The phone rings. The house phone. I'm in the shower. I hear it. My first impulse is to look at the door, make sure it's locked. That's my first impulse and I do it. I glance to the door knob, quickly and adjust my eyesight to see it locked and secured. I turn back to the showerhead, listening to the phone ring and ring, the water rushing out of the nozzle dulling the rings only slightly. The water is hot, maybe a little too hot for my taste, but I feel too lazy to reach over and lower the temperature.
I can walk better today than I could last night. I've already taken an nap and I feel myself yawn for another. My legs are raw and sketchy, I'm not good to them. I'm not good to anything really. I'm not good. I don't know if I mind, I might. Speaking about it may show that I care somewhat, if not a lot. Pretending not to care feels a lot more like Procrastinating than anything.
I'm sitting at the dining table littered with camera film and a fine assortment of junk food. I have a t-shirt on and blue underwear. Fresh out of the shower, but I still feel dirty. I can see the bathroom light still on down the hall and I cringe. There's the constant clicking of a hidden clock somewhere, keeping time, reminding me it's all passing me by. I could sit here and watch the shadows move. I could sit here and ignore the ants crawling around at my feet. I could keep telling myself I don't need any cereal right now, though that sounds amazing. And as I glance around I still don't know where the fucking clock is.
When you walked out of my room last night I fell asleep. You probably weren't even to your car yet and I was gone. Today hasn't been bad, but I want to start over, maybe take a shower earlier. I'm wondering if eating some cereal will put me in a better mood, or if it's the book I'm reading that's making me feel irritable. It's odd how things affect me, like books and movies. I'll walk out of here with a different posture if it meant I was a part of something. If it meant I was a part of what I just witnessed or enjoyed. I have sick thoughts of being known. I have sick thoughts.

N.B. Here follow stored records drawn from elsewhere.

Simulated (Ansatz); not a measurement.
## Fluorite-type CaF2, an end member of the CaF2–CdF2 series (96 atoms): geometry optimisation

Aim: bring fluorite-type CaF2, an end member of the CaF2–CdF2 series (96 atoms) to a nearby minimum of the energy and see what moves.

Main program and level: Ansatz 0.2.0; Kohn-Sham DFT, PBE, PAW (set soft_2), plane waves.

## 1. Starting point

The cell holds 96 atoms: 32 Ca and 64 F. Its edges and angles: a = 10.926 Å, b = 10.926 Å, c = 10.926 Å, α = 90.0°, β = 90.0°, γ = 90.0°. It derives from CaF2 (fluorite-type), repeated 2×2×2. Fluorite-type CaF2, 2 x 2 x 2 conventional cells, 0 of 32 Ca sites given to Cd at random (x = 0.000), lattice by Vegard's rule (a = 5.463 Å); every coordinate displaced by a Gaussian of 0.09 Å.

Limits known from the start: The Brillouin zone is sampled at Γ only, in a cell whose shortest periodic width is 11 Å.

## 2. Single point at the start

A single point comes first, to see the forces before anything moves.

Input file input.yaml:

There's somewhere to go tonight. There's stuff to happen, Why am I silently dreading it? Why? Why am I hungry? The shadows have moved and my shadow looks closer to the wall. I want company and a kitchen. I want reassurance. I want a thinner waist. I want a bowl of cereal.
Fuck it, I'm havin' one.
-Amanda
And maybe its the book that is affecting you, but what has it been so far? Sex and Patrick Bateman. I'll have to say that Less Than Zero affected me, hey, maybe it's just the way Bret Easton Ellis writes.